Ask a questionAsk a question
 

AnswerHopper testing - and its random nature

  • Wednesday, October 21, 2009 5:22 PMbbjbbj Users MedalsUsers MedalsUsers MedalsUsers MedalsUsers Medals
     
    Hopper testing is all very well, but by definition its testing random things.

    Whilst a valid style of test we really need some kind of control over the randomness, i.e. make it reproducible so we can a) find bugs and b) test what we think is a fix is really a fix - by re-running the same hopper session.

    So
    i) Does anyone know how to re-run hopper such that it generates reproducible testing? - i.e. presumably how to seed its random number.
    ii) Whilst MS testing will test for 2 hrs - given its a fairly random test, does anyone have any guidelines as to how long we should run it so a 2 hrs session is likely to pass ?. We typically hopper test for about 4 hrs, but one of our apps failed the MS testers Hopper test....
    iii) Anyone know how to stop hopper test app 'normally' - you seem to have to crash the emulator/device to stop it.
    iv) Given hopper is also testing the rest of the system - even if you remove as much as possible - e.g. all Start items etc - what happens if there is a problem with any other part of the WM emulator/device + that dies - does that count as a Hopper failure in MS testing?

    •  

Answers

  • Thursday, October 22, 2009 2:35 AMM FrancisMSFTUsers MedalsUsers MedalsUsers MedalsUsers MedalsUsers Medals
     Answer

    Whilst a valid style of test we really need some kind of control over the randomness, i.e. make it reproducible so we can a) find bugs and b) test what we think is a fix is really a fix - by re-running the same hopper session.
    So
    i) Does anyone know how to re-run hopper such that it generates reproducible testing? - i.e. presumably how to seed its random number.
     [Mike Francis] There is an excellent blog article on this topic here: http://blogs.msdn.com/hopperx/archive/2005/08/24/455572.aspx

    Here is an excerpt:
    Let me explain what *is* possible: Strictly speaking, you can reproduce any particular Hopper run by using its random seed as a parameter (-sxxx) when you invoke the test. Hopper derives its randomness by calling rand() which is completely predictable if you to know its seed. All Hopper actions are bound by this rand() functionality so keystrokes (and screen taps) sent to the device from one seed run will reproduce 100% to a similarly seeded device.

     

    You also have the ability to use the Verbose (-v) flag which will print each key being sent to the device in your debug output. I have heard stories of saving this output to a file and then writing a simple input program that can ‘replay’ this file. But again, if you have the previous log, this isn’t really necessary since you can always reply the events with Hopper using the previous seed.

     

    Next, why it doesn’t work: In general replaying Hopper runs longer than a few minutes will NOT reproduce the same run and will give you different results. This is frustrating because we want Hopper to work this way and it certainly seems like it should, but it doesn’t.

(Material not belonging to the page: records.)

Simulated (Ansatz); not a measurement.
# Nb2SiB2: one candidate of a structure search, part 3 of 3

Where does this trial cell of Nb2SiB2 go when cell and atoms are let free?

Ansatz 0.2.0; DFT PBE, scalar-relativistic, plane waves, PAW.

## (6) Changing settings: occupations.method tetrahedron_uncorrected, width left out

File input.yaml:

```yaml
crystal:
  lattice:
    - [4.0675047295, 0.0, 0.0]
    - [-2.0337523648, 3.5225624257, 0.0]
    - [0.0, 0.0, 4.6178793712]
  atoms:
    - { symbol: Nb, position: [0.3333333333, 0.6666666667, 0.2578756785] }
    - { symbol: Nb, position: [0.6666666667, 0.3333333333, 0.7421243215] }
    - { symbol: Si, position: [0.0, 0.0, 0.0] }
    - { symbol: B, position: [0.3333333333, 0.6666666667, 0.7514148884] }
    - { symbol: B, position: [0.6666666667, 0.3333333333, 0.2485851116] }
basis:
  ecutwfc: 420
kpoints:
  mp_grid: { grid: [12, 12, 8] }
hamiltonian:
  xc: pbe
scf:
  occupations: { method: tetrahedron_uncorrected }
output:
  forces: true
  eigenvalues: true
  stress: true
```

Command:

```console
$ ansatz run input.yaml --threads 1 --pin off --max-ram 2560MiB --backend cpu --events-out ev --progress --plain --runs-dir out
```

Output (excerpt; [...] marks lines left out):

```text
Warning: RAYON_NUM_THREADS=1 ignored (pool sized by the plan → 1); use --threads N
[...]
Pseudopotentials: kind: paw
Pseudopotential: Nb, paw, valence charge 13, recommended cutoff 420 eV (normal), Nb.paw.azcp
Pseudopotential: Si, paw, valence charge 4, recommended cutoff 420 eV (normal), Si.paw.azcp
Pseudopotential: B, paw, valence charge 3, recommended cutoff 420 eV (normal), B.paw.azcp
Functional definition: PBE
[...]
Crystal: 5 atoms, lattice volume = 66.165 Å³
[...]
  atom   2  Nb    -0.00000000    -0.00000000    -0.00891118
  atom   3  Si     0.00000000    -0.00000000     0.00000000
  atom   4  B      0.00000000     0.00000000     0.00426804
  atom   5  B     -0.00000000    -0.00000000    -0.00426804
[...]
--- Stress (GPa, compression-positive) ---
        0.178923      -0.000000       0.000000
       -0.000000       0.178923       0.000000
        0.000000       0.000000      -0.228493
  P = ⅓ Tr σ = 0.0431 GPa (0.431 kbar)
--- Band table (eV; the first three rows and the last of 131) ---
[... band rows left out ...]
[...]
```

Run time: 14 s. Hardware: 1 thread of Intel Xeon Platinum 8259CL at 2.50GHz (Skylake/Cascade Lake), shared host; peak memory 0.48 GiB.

    Hopper sends its keystrokes and screen taps directly to GWES as fast as the system will allow and often the UI will be trying to catch up. GWES is busy trying to process the keys and the UI is busy trying to keep up. As widows are being created and destroyed, the timing of each input is critical and easily missed - a keystroke intended for one window is actually sent to another. Once this happens just once - your run has been altered and you are no longer on the same path.

     

    ii) Whilst MS testing will test for 2 hrs - given its a fairly random test, does anyone have any guidelines as to how long we should run it so a 2 hrs session is likely to pass ?. We typically hopper test for about 4 hrs, but one of our apps failed the MS testers Hopper test...
    [Mike Francis] It’s hard to put a number on that –but in general the longer you application will run under Hopper the more confidence you can have that in the certification test it will pass.

    iii) Anyone know how to stop hopper test app 'normally' - you seem to have to crash the emulator/device to stop it.
    [Mike Francis] Again the HopperRx blog to the rescue. See here: http://blogs.msdn.com/hopperx/archive/2006/11/30/oh-please-make-it-stop.aspx

    iv) Given hopper is also testing the rest of the system - even if you remove as much as possible - e.g. all Start items etc - what happens if there is a problem with any other part of the WM emulator/device + that dies - does that count as a Hopper failure in MS testing?
    [Mike Francis] This is a possibility, which is why the FocusApp is important; to constantly bring your application to the foreground. Typically you can tell if the error is caused by your application or the OS.

    Thanks,
    Mike

All Replies

  • Wednesday, October 21, 2009 8:47 PMjaybo_nomad Users MedalsUsers MedalsUsers MedalsUsers MedalsUsers Medals
     
    iii)  Here's a way to stop hopper:

    http://blogs.msdn.com/hopperx/archive/2006/11/30/oh-please-make-it-stop.aspx

    Hopper is perhaps my favorite example of painfully obtuse development tools.  Maybe Scott Hanselman can hook up BabySmash to Hopper to improve usability.
  • Wednesday, October 21, 2009 10:50 PMGousekhan-MSFTMSFT, ModeratorUsers MedalsUsers MedalsUsers MedalsUsers MedalsUsers Medals
     

    Hi Bbjbbj,

    i)
    Refer Link : http://blogs.msdn.com/hopperx/about.aspx

    Hopper stresses the entire device and will execute anything accessible through the UI many, many times. It has no knowledge of where it is at any time and has limited ability to detect poor system health. Hopper executes randomly, thus different bugs might be encountered each time the tool runs.

    ii)
    The application must complete two hours of Microsoft’s Hopper test without exhibiting unpredictable behavior, hanging or crashing.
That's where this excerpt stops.